For the second straight year, if “Best” weren’t limited to five, 32 Bar Blues would be one of the golden choices. The combination of tight copy strengthened with specifics and speckled with humor, all in a single paragraph, is unique. This column doesn’t have room for much, but just check out these clever product headings:
STONE TO THE BONE
HERE COMES DE HONEY MAN
So why isn’t it in the top five? It’s a clever one-string fiddle, sometimes over the top. Cleverness can bite.
The total description of tee shirts, headed by “THE EASY WINNERS”:
Greater tone, greatest feel. Velvet washed cotton jersey. Softness and patina like old truck paint. Short sleeves. Rib V-neck. None better. Made in the USA. Copper or Chambray. Sizes: M-XXL.
How many skimmers stop cold at “old truck paint”?
Next: Northwest Wild Foods has photographs so appetizing-looking they generate instant desire. But for our purposes, the photos are ancillaries. Basic appeal comes from the copy. This example indicates how close the persuasion can be, for “Fresh Frozen Marionberries”: “A plump and juicy blackberry, marionberries have less seeds than traditional blackberries, but an intense flavor making an excellent choice for pies, jams, smoothies and more.” OK, guys, clean up your grammar and add some relevant specifics and maybe we can move up to a higher level.
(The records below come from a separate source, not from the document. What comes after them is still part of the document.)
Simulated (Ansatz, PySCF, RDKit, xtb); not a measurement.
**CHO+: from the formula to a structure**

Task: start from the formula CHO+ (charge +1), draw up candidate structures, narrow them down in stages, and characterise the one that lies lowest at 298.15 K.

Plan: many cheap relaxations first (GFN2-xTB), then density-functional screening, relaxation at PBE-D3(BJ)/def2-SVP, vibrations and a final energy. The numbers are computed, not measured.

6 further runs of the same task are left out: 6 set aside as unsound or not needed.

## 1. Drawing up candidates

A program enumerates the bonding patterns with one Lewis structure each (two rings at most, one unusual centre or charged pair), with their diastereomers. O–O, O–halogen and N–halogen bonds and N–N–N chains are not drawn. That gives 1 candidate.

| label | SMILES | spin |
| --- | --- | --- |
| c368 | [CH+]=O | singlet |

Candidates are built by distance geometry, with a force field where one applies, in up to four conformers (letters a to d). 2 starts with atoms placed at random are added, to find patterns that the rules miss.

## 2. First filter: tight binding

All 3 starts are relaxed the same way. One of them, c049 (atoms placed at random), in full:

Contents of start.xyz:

Next: Choxi may be an advance look into the future of online catalogs. (The company formerly was named Nomorerack.) On the screen are eight or nine unrelated items, each one represented by original price, discount price, and one or two lines of descriptive copy. The copywriter is merely a housekeeper, but the importance of quick scanning becomes apparent when scrolling down, page after page, with as possible total of a hundred or more discounted items. The idea of having to register for membership, tied to a flat $2 shipping charge, isn’t about to cause panic at Amazon, but the site is still relatively new … and loaded with apparent deals, clearly stated.